KazeAizen said:
Im doing that almost exclusively now. What I'm thinking though is that even though physical game retailers are slowly being out dated if say Gamestop were to fail that would actually open up the door for actual legit competition which is what drives free markets. They could have actual real sales on games instead of the bullshit buy 2 get one new or whatever horseshit that they do now. I mean Steam has GoG to compete with and one other I think that I can't remember but they have competition. Gamestop basically has a Monopoly.
What worries me there is that it might actually end up with a similar result to (though not identical or on the same scale as) the 83 crash's [precursor of Pac-Man and ET. Companies may not look at the market and say "there's an opening," but rather "holy crap, if Gamestop can't make it, maybe there's no money in it" and leave it to box stores and etailers.
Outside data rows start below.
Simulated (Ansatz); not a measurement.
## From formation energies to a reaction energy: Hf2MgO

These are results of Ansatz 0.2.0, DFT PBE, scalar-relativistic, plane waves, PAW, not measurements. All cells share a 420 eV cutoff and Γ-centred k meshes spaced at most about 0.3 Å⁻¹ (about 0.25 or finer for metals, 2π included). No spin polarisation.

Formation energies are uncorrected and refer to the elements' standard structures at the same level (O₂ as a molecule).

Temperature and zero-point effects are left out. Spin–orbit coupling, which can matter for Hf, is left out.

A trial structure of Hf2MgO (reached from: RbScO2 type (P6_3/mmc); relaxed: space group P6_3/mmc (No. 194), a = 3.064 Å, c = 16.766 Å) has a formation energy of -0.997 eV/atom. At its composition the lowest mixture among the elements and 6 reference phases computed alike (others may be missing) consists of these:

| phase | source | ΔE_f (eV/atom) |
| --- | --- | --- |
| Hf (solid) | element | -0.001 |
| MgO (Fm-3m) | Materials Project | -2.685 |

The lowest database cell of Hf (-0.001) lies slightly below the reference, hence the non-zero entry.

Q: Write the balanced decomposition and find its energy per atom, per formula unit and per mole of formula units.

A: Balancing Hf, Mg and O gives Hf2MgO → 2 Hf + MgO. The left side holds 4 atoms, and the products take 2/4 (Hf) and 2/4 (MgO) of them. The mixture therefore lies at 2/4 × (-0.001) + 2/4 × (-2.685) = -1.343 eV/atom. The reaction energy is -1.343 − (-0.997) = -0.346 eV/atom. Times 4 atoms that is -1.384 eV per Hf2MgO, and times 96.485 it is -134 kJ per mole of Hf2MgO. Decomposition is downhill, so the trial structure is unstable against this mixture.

And let's face it. There isn't a lot of money in gaming stores. Games are a loss leader product. When I worked retail, the stores on average got about two bucks, maybe three for a game. The whole reason Gamestop's model exists is because games are a terrible product to move on. Amazon and Wal-Mart love them because they use them to get people into their stores or onto their site. Hell, Amazon even offers funny money as an incentive to keep you on the site. When I was working at Wal-Mart, the manager even acknowledged this and encouraged us to push other items on the folks who just came in for a video game.
This is not to say Gamestop are the good guys, but rather that their model exists for a reason: the games industry treats retail like crap. I'm sure they would get rid of retail for more than just used games if they could.
More to the point, anyone to take up the slack of Gamestop will likely be just as bad, because of the reality of a strictly games retail business.
I'm going to sort of bring this back around to tags, because I think there's a connection here. Many of the problems with digital services come from the same source: pressure from the publishers/devs. Be it Valve or Origin or PSN, there's some industry input by necessity, because otherwise, publisher X or Y might take their ball and go home. Or worse, come up with a competing service (Origin, EA Access). They're either run by or at the mercy of the industry. Many game companies would pull out if DRM wasn't in games, for example. I suspect that moderation of Steam Forums was also not something Valve came up with on its own. And I suspect there will be pub/dev control of tags for the same reason.
Digital stores have different challenges from retail, but there is definitely a constant: they're bumping against publishers.